In 1974, Turkey invaded Cyprus and to this day occupies one-third of the island nation. Northern Cyprus remains the only occupied territory in Europe. Nor is Northern Cyprus simply disputed. Unlike the West Bank and Gaza—which were not a recognized part of an independent country when controlled by Egypt, Jordan, or Israel—northern Cyprus was and remains as much occupied by Turkey as Kuwait was by Iraq.
It is not surprising, therefore, that passions remain high in Cyprus, especially as the 40thanniversary of the Turkish invasion and occupation approaches. After reports surfaced that Cypriots snatched a Turkish flag waved at a rally and burned it, Turkey’s European Union minister Egemen Bağış demanded an explanation and investigation. “Of course, burning the flag is not their place. We expect the Greek Cypriot Administration of Southern Cyprus to give a very clear reaction to those who burned the flag,” Bağış reportedly said. Hürriyet Daily News continued, “Bağış indicated that protection of the Turkish flag’s honor must be an issue also for Greek Cypriots….”
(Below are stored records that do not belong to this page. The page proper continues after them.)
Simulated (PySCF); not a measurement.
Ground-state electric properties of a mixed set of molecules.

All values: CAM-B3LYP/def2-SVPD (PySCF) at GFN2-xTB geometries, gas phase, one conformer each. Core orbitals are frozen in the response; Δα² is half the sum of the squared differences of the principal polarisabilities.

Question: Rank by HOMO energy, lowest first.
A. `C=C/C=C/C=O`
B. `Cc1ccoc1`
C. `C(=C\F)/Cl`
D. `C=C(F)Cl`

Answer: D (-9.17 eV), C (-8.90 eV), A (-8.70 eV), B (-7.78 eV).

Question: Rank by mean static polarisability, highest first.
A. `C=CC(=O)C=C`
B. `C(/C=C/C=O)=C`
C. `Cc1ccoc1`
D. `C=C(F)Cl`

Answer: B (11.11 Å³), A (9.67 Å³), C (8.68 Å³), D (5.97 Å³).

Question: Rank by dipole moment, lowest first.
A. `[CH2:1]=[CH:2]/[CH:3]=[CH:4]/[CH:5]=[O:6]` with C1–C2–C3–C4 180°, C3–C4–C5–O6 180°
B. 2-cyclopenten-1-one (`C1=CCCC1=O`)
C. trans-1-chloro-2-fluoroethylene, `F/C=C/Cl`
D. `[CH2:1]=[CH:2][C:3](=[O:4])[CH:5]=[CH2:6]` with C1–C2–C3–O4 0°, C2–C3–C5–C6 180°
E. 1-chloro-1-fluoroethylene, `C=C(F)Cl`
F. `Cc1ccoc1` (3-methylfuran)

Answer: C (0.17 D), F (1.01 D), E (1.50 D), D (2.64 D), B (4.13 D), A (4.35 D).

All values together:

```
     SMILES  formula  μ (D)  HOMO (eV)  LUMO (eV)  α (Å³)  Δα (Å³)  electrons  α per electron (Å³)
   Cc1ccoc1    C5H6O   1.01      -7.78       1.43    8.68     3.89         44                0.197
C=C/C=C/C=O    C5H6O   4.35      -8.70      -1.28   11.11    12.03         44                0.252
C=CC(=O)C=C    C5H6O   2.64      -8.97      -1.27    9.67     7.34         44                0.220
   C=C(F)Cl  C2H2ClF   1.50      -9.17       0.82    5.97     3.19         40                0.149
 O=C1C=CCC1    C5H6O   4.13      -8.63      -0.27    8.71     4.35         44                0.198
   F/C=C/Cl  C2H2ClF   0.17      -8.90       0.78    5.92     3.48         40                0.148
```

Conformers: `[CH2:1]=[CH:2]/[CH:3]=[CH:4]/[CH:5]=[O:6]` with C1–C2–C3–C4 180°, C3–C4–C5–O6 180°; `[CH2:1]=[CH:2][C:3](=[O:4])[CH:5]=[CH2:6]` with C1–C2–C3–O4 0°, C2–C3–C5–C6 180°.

What nonsense. Against the backdrop of the incitement in which Bağış’s partisans frequently engage, Turkish protestors regularly burn American flags. See, for example, new stories here, here, and here. While the flag burning is of course offensive—as is the fact that some of the Turkish protestors were doing so in outrage over Osama bin Laden’s death—no American official would dream of demanding investigations or seeking to punish the perpetrators. Bağış is known throughout both Turkey and Europe as a bit of a blowhard, but his comments should remind Europeans just how unready Turkey is for the European Union. When it comes to respect of free speech, even Russia has a better claim to meeting European criteria.
As for Cyprus, even Bağış should recognize that it has far bigger concerns right now than genuflecting to an occupying army.